Bergeron dances a two-show tango

'Videos' host goes 'Dancing With the Stars'

Tom Bergeron is not going to waltz around the fact that his two hosting jobs –“Dancing With the Stars” and “America’s Funniest Home Videos” — are quite different.

“One of the shows features some of the most elegant, coordinated people you’re likely to come across, and the other one has complete, inept wrecks,” he says.

That diversity is just the way he likes it because it gives the avowed gym rat the chance to exercise two sets of hosting muscles.

Bergeron landed each job relatively easily. The first, “AFV,” came when he was hosting a New England Emmy Awards ceremony the same night “AFV’s” creator and executive producer, Vin Di Bona, was being honored.

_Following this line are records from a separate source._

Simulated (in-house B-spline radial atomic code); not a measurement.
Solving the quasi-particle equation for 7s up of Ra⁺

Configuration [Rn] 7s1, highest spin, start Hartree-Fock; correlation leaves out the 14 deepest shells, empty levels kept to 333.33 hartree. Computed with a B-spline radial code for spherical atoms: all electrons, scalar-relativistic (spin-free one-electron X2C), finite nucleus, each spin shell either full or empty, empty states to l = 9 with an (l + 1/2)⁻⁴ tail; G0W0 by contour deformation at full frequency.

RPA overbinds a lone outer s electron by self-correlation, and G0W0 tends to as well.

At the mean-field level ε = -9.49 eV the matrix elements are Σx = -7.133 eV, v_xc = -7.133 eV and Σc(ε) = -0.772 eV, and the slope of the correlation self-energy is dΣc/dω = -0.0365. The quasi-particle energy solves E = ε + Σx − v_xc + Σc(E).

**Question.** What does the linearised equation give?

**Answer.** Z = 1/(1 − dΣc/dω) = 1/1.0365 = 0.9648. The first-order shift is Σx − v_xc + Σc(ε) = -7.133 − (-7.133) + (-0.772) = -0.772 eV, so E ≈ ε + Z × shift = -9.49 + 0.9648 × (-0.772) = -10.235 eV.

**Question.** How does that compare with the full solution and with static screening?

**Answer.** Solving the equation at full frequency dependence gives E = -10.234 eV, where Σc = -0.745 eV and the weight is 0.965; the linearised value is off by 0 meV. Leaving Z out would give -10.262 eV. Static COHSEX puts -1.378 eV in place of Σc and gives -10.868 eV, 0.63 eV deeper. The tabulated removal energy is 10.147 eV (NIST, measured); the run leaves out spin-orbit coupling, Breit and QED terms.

“Much like live television, I was up there pretty much ad-libbing my way through the evening, and Vin’s mother, God bless her, leaned over to him and said, ‘You should hire him,’ ” recalls Bergeron, who also was hosting “Hollywood Squares” at the time. “Vin asked if I would like to host it, and I said, ‘Well, sure.’ It was that easy. That was the difficult part of the negotiation right there.”

Di Bona says Bergeron brings a different set of qualities to the table than “AFV’s” original host, Bob Saget.

“Bob was a comedian’s comedian. Tom is an everyday guy,” Di Bona says. “Tom’s comedy comes from being much more at ease, much less trying to make a joke than enjoying the joke, so the voiceovers are thinner, and his on-cameras are less joke on joke on joke and more directing toward the video. Neither is better than the other, they’re just different.”

Throughout “AFV’s” Bergeron era, the show has been a solid performer for ABC, placing either first or second in its respective time periods (Fridays at 8 p.m. and Sundays at 7 p.m.) in the key 18-49 demo five of the past six seasons.

For “Dancing With the Stars,” ABC approached him with what originally was going to be a six-week gig — hosting an adaptation of the British skein “Strictly Come Dancing.”

“They sent me a DVD of the show, and I immediately got it,” Bergeron says. “I thought this is a pretty interesting hybrid of old-style variety shows and modern reality shows and, unlike many, it really doesn’t have a mean bone in its body. It’s got good humor and a wonderful sense of sexuality with the costumes and flamboyance and a live orchestra.”

Instead of being a temp job during the summer of 2005, however, the show became a monster hit, and “Dancing With the Stars” has become a consistent top-10 performer and a rare “event” series along the lines of Fox’s “American Idol.”

“‘Dancing’ is actually much easier for me because it’s live, and I just love going out there knowing there’s no net, there’s no second take,” Bergeron says.

Still, it was a challenge for Bergeron to figure out the right way to host the program, which sprinkles taped segments throughout each episode. A turning point came when he decided to train with dancer Ashly DelGrosso Costa so he could do a quick step during one of the results shows.

“I needed to understand emotionally and physically what these celebrities go through as opposed to just having an intellectual understanding about it,” Bergeron says. “From that point on, my hosting of the show became much more focused and confident than it had been in the earlier segments.”

Bergeron had already been through the process of finding his footing when he arrived at “AFV” in 2001, developing his groove after Saget spent seven years leaving his mark on the skein.

“Bob is a standup comic, and I think of myself as a broadcaster, so my approach is much more laid back and drier than Bob’s was,” Bergeron says. “I worked with the writers to find out what would work for me and what wouldn’t, and that sort of happened over the first couple seasons.

“Anybody who takes on a new job in any field knows that there’s a process of getting acclimated and finding your way around the office, what’s the good watercooler talk, where’s the best restaurant in the neighborhood and all that stuff,” he continues. “Hosting a television show isn’t any different. The only difference is you’re learning on the job in front of millions of people.”